Some jobs are too tricky to leave to your computer unsupervised, but RDPi has tools that speed up even the most tedious of programming tasks.
A computer will do exactly what you tell it to do, no matter how much that request might defy common sense. A perfect example of that truism is the ubiquitous and sometimes dangerous "find and replace." You can tell any decent source-editing tool to replace all instances of the field name CUSNAM with CUSNME and it will dutifully do exactly that, and thanks to the cryptic nature of field names in RPG, the chances are that the execution will be flawless. However, use find and replace enough and you will eventually run into a situation where the editor replaces things you really didn't want replaced. This article shows you how to combine a couple of features of Rational Developer for Power Systems Software for IBM i (RDPi) to create a semi-automated find and replace mechanism.
Do What I Mean, Not What I Say!
At the end of the day, programming boils down to telling a computer to execute an intricate series of very specific steps. Having a six-year-old, I can attest to the similarities between a very powerful but very literal computer and a grade-schooler jazzed on strawberry donuts (it's that time of year here in Illinois, but I digress). Attention to the smallest detail is critically important: even if you tell a first-grader to put on clothes and carefully specify both outer clothes and underwear, but forget to precisely identify the order of said apparel, you are liable to end up with a child who either will be sent home to change or will start a new fashion trend for rap singers. The same holds true for a computer—in this case, the find and replace function.
Let me show you an example.
Figure 1: This simple program retrieves the address information from an order. (Click images to enlarge.)
In Figure 1, you see a simple program that takes an order number and then chains out to the customer order history file to get the address information for the customer. It mostly involves a couple of moves, but also a little formatting. There are other ways to do this, such as using qualified data structures and EVAL-CORR, but this example suffices for today's purpose.
The business problem is that the CUORDHST file is being changed. Rather than being the customer order history file, it is going to be a more generic order history file, ORDHIST. In keeping with the file rename, all fields in the file will be renamed, and rather than having the prefix CH, they will instead start with OH. The field CHNAME, for example, will become OHNAME. This seems relatively straightforward, and a simple find and replace of CH to OH ought to work; that is, until you look at line 002000. Your CHAIN operation will be transformed into OHAIN, which won't compile. Interestingly, this isn't the worst problem. Since this won't compile, you'll find the problem right away. Other more subtle errors can be introduced, from changes in text literals to changes in comments. The point is that a fully automatic find and replace function isn't always perfect.
Semi-Auto vs. Fully Automatic
How do we get around the problem? RDPi provides a way of inserting yourself into the flow of find and replace. It consist of two separate techniques that, combined, make for a very productive large-scale replacement mechanism. The first part is fairly common to most text editors: you can do one change at a time.
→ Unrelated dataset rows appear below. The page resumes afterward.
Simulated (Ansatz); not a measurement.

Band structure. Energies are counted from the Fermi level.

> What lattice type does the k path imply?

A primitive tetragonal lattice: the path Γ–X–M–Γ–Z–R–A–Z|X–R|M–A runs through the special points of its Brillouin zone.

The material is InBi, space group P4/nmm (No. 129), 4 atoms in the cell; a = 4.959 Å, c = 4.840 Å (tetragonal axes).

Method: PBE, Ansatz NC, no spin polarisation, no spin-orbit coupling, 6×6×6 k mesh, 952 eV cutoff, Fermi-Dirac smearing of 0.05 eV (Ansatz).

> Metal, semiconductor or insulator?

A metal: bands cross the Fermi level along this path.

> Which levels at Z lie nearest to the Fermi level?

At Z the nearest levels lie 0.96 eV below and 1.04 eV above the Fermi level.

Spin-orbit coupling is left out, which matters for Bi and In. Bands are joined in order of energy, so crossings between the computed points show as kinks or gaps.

Figure 2: The Find and Replace dialog provides buttons to change one instance at a time.
Figure 2 shows the Find and Replace dialog. You can see the buttons Next, Previous, and Replace, which allow you to move through the source file one change at a time (as opposed to the Replace All button, which replaces every occurrence of the Find string). This is a somewhat primitive but functional alternative, and it's what most editors provide. However, the problem is that often (in larger programs especially) the lines are some distance apart and it's not always clear which lines you need to change. So you have to go through the tedious task of hitting Next, jumping to the next section of code, determining if this line needs to change, and then moving on to the next occurrence.
Wouldn't it be nice if you could filter the view so that you saw only lines eligible for change? As you might guess, RDPi provides just such a technique. If you click on the All button (not Replace All!), you'll see the results in Figure 3.
Figure 3: Hitting the All button filters the view to show only lines containing the Find text.
This is pretty significant. While the example I showed today is obviously trivial, imagine one of those 27,000-line programs that has been converted twice (first from S/38, then to ILE RPG). You could easily see every line that might need to be changed and then spin through them. This is a standard RDPi filter view, with the plus signs (+) on the left of the source allowing you to expand or contract sections of the code as needed to get context. In fact, the filter is so standard that you don't need to go into the Find and Replace dialog to get it. Figure 4 shows how to execute the same filter using the standard right-click Context menu in the source.
Figure 4: You can use the Context menu to filter by selected text as well.
To filter the source, first select the text you want to filter by. This is really easy for fields and files and the like; you can usually just double-click on the name and RDPi is smart enough to isolate it from its surroundings. But even if you can't—as in this case, where you want to filter the first two characters of a field name—just use the standard keyboard or mouse controls to mark the text you want to filter by. Then, just right-click in the source to bring up the Context menu and choose menu option Selected, sub-menu option Filter Selection. You will see the same filtered view you saw using the All button, although without the Find and Replace dialog.
One last point: You may notice a difference between your screen and the one in the article. In Figure 4, you'll see that the Filter selection sub-option has the text "Alt-F" to the right, which indicates that the command has a shortcut, Alt-F. Yours probably doesn't have that, because I created the shortcut myself. I used the Preferences menu to add my own User Action that binds the Alt-F key to the filter selection action. Now, I can just mark some text and then hit Alt-F to filter the source. That's just a little trick that I'll cover in more detail in the next installment of "Practical RDPi."